Every day this week, as Fast Company readers vote to decide the single greatest geek moment in history, we’ll also present a debate over geek moments that we hope will get your juices flowing. It’s something to make you think as you get ready to exercise your sacred franchise.
As part of this week’s bracket competition to determine the greatest geek moment in history, we’re presenting daily debates that include technologists, culture mavens, software makers, and authors. They argued the merits of their personal favorite geek moments over email. And now we present those debates, lightly edited, for your reading pleasure.
Limor Fried (Ladyada), founder and CEO of Adafruit Industries My personal pick for greatest geek moment was when Augusta Ada King, the countess of Lovelace (referred to as Ada Lovelace) discovered that she could write a program/algorithm that could be executed by a machine. This was Charles Babbage’s analytical engine. She’s usually considered the first world’s first computer programmer. That “spark” set so much in motion. The very idea of humans being able to command machines in addition to just mathematics started with this very early and profound “geek moment” in the 1800s.
Steve Sansweet, founder of Rancho Obi-Wan, the world’s largest Star Wars museum, in Petaluma, California. The premiere of Star Wars on May 25, 1977, did more to launch geek culture as we know it today than any other single event in the history of geekdom. It had–and continues to have–a unique pull on three generations and millions of people worldwide. It helped change “geek” from a pejorative to, in the eyes of Hollywood and the licensing business, someone to court. And it strengthened the idea of fandom and, eventually, gave it true power.
Fried A long time ago in a galaxy far, far away . . . wouldn’t be possible unless someone, a geek, discovered that we could write programs and algorithms that could be executed by a machine. It’s part of a connected chain of events. One made another possible. I think even C-3PO, human-cyborg relations, would agree. Besides, Princess Leia and Ada Lovelace are both smart, powerful women, who also just happen to rock out the same hair style.

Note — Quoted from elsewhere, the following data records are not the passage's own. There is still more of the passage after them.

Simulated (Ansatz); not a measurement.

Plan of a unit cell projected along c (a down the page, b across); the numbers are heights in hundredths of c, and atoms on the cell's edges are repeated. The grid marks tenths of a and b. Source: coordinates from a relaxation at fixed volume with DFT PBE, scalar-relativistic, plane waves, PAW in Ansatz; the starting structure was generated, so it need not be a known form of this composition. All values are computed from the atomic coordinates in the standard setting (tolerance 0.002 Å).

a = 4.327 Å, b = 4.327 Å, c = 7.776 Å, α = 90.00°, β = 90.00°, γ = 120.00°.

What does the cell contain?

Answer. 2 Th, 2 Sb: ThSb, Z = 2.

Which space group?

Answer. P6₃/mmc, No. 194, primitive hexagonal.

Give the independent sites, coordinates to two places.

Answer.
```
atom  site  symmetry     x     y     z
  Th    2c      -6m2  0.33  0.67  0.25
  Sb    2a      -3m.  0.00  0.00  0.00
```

Sansweet While I truly admire a brilliant woman born 200 years ago who had a passion for science and math, one could equally argue that the Antikythera mechanism, built 2,000 years ago, was the first true computer that had been lost in the mists of time. Star Wars can also be traced back thousands of years to the underpinnings of mythology, from the hero’s journey to the wise mentor and, in a delightful twist, the damsel not in distress but in control. Princess Leia, in fact, made it possible for girls to get their geek on in a previously male-dominated subculture.